Simple Harmonic Motion(SHM) is represented here using a mass that is attached to a spring. The other end of the spring is fixed to the middle of a horizontal surface. In this model there is no friction. This SHM simulation was designed to help students better conceive the relationship between position, velocity and acceleration.
The simulation allows the student to vary the mass of the oscillating mass and the strength constant of the spring. Thus, the student will be able to make conjectures on subsequent motion as the inertia and net force have changed. These variances will help the student gain a deeper understanding of Newton's Laws.
Finally, the SHM simulation can be done in 2 dimensions creating elliptical motion. Newton wrote this is the Principia and the motion is similar to planetary orbits.

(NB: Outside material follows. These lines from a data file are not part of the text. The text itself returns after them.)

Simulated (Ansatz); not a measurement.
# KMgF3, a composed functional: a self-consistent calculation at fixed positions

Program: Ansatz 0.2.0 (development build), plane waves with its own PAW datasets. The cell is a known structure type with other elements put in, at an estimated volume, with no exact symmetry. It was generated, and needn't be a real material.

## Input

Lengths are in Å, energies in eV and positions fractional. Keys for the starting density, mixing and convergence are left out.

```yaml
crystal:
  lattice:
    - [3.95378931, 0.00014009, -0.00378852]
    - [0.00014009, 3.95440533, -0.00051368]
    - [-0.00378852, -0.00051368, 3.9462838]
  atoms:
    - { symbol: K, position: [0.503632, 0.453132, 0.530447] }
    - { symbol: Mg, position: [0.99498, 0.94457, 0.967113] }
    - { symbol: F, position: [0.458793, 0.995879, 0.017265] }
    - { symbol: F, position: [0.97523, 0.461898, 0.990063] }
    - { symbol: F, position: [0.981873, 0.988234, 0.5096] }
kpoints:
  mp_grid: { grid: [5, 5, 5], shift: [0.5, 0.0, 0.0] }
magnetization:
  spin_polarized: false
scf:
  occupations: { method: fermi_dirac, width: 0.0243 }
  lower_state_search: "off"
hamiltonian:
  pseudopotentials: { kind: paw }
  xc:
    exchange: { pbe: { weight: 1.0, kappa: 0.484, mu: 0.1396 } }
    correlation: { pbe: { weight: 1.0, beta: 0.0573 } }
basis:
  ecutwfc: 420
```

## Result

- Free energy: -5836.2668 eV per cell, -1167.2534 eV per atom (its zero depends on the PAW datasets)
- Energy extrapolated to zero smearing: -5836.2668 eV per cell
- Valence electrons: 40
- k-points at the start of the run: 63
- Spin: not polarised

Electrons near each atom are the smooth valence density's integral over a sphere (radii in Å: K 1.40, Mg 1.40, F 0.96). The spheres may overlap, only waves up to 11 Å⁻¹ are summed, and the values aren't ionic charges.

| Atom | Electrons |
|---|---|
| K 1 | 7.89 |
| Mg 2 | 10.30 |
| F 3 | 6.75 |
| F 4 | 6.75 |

The coding was done by Jacob Kelter. Help uploading and editing the lesson was given by Kelvin Lao.
Learning Objectives:
Directions:
This is a simulation of a mass and a spring oscillating on a frictionless table in 1 dimension. Observe the code and observe the motion of the turtle. (You will probably need to increase the speed slider for it to move quickly enough)
Observe the motion of the turtle. What do you notice?
Motion Graphs:
Point out the slope of the x-coordinate vs time graphs and see if it matches the velocity graph below.
Point out the slope of the x-velocity vs time graphs and see if it matches the acceleration graph below.
Calculate the period for one full cycle.
Calculate the frequency for one full cycle.
When velocity is zero what is the position? When the position graph has a negative slope, what is the sign of the velocity? The acceleration?
Increase the mass of the turtle and make a prediction. What should happen? What did happen? Why is this so?
Increase the spring constant and make a prediction. What should happen? What did happen? Why is this so?
Draw the force and velocity vectors on the turtle when it is:
Play with the code as much as you like. Please observe the motion change of the turtle as you change the spring constant and mass of the turtle.
For the following questions, you can look into the NetLogo code tab under the simulation. What does the “SETUP” button initiate?
What does the “GO” button initiate?
Identify which part of the code represents the spring force and paste it below.
Why is the force of gravity, mg, not in play here?
Now the turtle can move in 2 dimensions. If Vy=0, will it move in 2D motion? Explore the model and answer the questions below. (Again you will need to increase the slider speed)
Now, set the turtle in 2 dimensional motion. Play with the model as much as you like. Please observe the motion change of the turtle as you change the spring constant and mass of the turtle. Describe what you see.
Draw the 2D trajectory and include the velocity and force vectors on the turtle at the far end of ellipse and two other points of your choosing.
What other bodies in nature has a trajectory of this shape?
If you increase the mass, is the trajectory larger or smaller? Why is this so?
If you vary the spring constant while keeping the mass fixed, is the trajectory larger or smaller? Why is this so?